LAKE PLACID - A groundbreaking legal case about which government can regulate boathouses isn't over yet.
The Grimditch family hopes the state's highest court will review a June 28 appellate court decision that ruled the town of North Elba does have jurisdiction over boathouses on Lake Placid. Previously, an Essex County judge had sided with the Grimditches, saying only the state can regulate boathouses because they're on navigable waterways, not on land.
Lawyers for the family filed a motion to appeal the case to the New York State Court of Appeals on Aug. 1. In the motion, attorney Mandy McFarland of Albany said because the state Supreme Court Appellate Division's Third Department stated it had ruled incorrectly on prior cases and used what she called a "novel" interpretation of sovereign land ownership, the case should be reviewed.
The larger of the Grimditch family’s two Lake Placid boathouses, which are at the center of an ongoing court case, is seen in July.
(Enterprise photo — Chris Morris)
"The issue of whether the State holds title to the land under Lake Placid in its sovereign capacity is unique, has 'precedential' impact, reverses prior case law issued by this Court, and should be certified for review," McFarland said.
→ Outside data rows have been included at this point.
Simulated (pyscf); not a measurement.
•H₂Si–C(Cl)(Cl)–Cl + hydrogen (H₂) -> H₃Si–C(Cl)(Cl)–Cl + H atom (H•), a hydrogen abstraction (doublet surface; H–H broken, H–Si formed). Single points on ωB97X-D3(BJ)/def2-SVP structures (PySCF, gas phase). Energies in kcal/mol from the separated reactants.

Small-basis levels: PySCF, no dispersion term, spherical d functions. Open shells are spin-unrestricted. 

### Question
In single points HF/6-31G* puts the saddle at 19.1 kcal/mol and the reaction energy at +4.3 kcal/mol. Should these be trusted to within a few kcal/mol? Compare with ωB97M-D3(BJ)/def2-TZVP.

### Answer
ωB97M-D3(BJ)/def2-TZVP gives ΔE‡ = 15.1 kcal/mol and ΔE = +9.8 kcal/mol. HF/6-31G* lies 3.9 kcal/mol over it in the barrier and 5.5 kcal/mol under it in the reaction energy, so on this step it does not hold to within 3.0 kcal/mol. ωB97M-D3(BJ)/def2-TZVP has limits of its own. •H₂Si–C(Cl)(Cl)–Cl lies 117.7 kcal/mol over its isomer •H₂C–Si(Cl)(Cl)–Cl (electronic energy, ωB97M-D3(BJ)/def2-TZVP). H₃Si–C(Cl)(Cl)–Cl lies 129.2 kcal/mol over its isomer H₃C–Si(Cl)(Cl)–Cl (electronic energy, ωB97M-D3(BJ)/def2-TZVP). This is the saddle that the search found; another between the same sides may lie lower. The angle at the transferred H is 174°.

Ron Briggs, attorney for the town of North Elba, said the family will need permission from the Third Department to bring its case to the Court of Appeals. It can also get permission from the Court of Appeals itself, he said.
Briggs said it's unlikely the appeal will be granted for two reasons.
"One, the Third Department's ruling was unanimous," Briggs said, noting the panel of judges took an unprecedented seven months to reach its decision. "Two, it wasn't final, because it was sent back to Supreme Court for further proceedings. But you ever know."
The Grimditches started building two boathouses on Lake Placid in 2010, without town permits. The town sought to penalize them and have the buildings torn down. North Elba's land-use code says a boathouse must accompany a primary structure; neither of the Grimditch boathouses meets that requirement.
The smaller boathouse also violates town setback rules because it's too close to neighboring properties.
In his 2011 Supreme Court ruling, Judge Richard Meyer cited two previous court cases - Higgins v. Douglas and Mohawk Valley Ski Club v. Town of Duanesburg - in which higher courts ruled that a local land use code "is preempted where the dock, building or structure is located in a navigable water, because in that instance, the state has exclusive jurisdiction."
The Appellate Division felt differently, overturning Meyer's decision. It added that Lake Placid isn't owned by the state in its "sovereign capacity," and that most of Lake Placid falls within the town's boundaries, meaning the land-use code is applicable.
In regard to the overturning of prior case law, McFarland cited a 1991 opinion by U.S. Supreme Court Justice Clarence Thomas, who stated that overruling or reconsidering a case is a "very serious matter." Thomas said just believing that a court was incorrect in a previous decision isn't adequate grounds for overturning it.
Meanwhile, Briggs said settlement negotiations continue between the town and the Grimditches. He said he couldn't discuss specifics of those negotiations because it is a matter of ongoing litigation.